With machine learning, anti-malware writers could "learn" to detect suspicious traffic and malware signatures even if the signature isn't known in the wild. The machine learning algorithms can read data used from user interaction, common malware signatures, and certain footprints left by malware and make a "learned" decision to either allow the malware to pass through and run or block it as suspicious. This type of security is already a part of some intrusion detection and intrusion prevention systems.
Machine Learning details are a complex subject mainly due to the algorithms and statistical analysis needed to create a positive outcome and reduce false positives or false negatives. One issue with machine learning and security analysis is the large chance for false positives. A false positive could be anything that generates an alert or blocks traffic based on data from the analysis application.
False positives in security can be extremely problematic, because the traffic blocked could be critical or a part of a legitimate application. Imagine your customers store sensitive data or send an emergency message only to have this data blocked due to a false positive.
False negatives are also an issue. A false negative leaves the network vulnerable to malware when the anti-malware software doesn't catch legitimate malicious software and allows it to pass through the network. This, too, can have devastating effects.
Issues and Benefits of Machine Learning and Information Security
Almost any industry can take advantage of machine learning. Security is a complex topic by itself, which means that applying machine learning to any security application is more difficult than other industries.
Every year, malware writers evolve their code into more efficient ways to avoid detection. Insider threats are also more prominent than previous years, and machine learning has helped to stop insider threats whether they are intentional or unintentional. Insider threats occur when disgruntled employees steal data or the employee is a victim of an attack and accidentally installs malware on the network.
With machine learning, your security application can take a snapshot of common file access. It uses the data as a benchmark to identify what is "normal" access. It continues to monitor files across the network and makes assumptions based on incoming data. When file access is suspicious, the security application sends an alert to the administrator or locks the file. This type of security and file access analysis is a good example of machine learning currently implemented in the information security industry.
One issue with security and AI is that both topics are extremely complex. Information security is difficult alone, but adding AI to the mix makes it even more difficult. The big reason the technology hasn't been more widespread is due to the limited availability of people who specialize in both AI and security. You need data scientists, developers that have worked with big data and machine learning, and then the right people to implement the solution.
You also need people who can monitor the solution to ensure that false positives and false negatives are at a minimum. These people need to be the deciding factor for alerts sent by the security software. A reduced amount of false notifications is dependent on the expertise of people installing the software, and these people are difficult to find.

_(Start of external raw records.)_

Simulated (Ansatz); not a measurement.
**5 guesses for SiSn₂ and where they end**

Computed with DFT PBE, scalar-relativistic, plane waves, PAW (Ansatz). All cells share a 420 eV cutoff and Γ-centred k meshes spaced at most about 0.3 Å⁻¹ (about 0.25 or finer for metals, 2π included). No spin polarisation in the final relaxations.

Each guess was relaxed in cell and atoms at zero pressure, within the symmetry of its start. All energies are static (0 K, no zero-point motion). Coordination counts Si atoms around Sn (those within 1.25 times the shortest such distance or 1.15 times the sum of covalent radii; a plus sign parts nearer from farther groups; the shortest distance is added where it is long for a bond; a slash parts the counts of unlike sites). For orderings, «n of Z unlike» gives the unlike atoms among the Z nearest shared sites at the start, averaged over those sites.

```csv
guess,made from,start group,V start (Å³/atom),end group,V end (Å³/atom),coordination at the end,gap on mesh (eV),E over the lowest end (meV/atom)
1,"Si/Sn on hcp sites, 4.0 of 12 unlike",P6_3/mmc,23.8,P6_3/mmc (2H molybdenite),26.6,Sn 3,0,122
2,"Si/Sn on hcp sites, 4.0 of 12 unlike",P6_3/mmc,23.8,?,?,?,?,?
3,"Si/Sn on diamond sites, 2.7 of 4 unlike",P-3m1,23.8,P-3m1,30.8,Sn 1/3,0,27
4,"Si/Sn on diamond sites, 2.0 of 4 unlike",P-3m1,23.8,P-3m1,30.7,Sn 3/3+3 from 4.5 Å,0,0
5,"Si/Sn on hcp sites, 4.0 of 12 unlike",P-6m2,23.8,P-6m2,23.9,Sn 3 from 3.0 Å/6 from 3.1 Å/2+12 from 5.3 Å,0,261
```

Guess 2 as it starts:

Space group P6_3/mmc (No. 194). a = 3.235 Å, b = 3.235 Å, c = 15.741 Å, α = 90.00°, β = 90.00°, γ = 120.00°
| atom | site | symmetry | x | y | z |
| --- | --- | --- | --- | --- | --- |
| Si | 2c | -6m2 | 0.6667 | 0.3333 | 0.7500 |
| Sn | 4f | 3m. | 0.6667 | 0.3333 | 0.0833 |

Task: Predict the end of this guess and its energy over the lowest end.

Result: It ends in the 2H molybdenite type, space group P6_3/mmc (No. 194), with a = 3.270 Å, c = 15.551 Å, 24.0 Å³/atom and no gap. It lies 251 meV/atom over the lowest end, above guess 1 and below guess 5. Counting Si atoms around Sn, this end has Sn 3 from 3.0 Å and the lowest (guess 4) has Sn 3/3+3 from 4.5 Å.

The cyber security talent pool is small compared to other areas of IT such as administration and development. Cyber security is an untapped wealth of information that is much more difficult to master, so many applicants focus on basic information technology. It's also an industry that doesn't have many junior level employees because these new applicants need to get experience in basic network administration before moving on to cyber security.
Another issue tied to finding talent is the cost of this talent. Having a security analyst on-hand 40 hours a week (and overtime for on-call support) is expensive. It's an expense that most small businesses can't budget for.
Machine Learning and the Future of Security
Machine Learning is the future of technology in all aspects of the industry. Most industries that use IT have research in the field such as healthcare, eCommerce, business, and sales. Research has opened several doors to building better software that can take big data and learn from it to help us humans make educated, efficient decisions. This technology can even make educated projections of what could happen in the future such as what will be the best product to sell or what could be the next malware signature.
Although it's not widespread just yet, machine learning in security will greatly help companies reduce risk impact and improve protection of customer data. It's a long way before it's affordable and available at low costs, but as with most technology, it will become available for small businesses with time.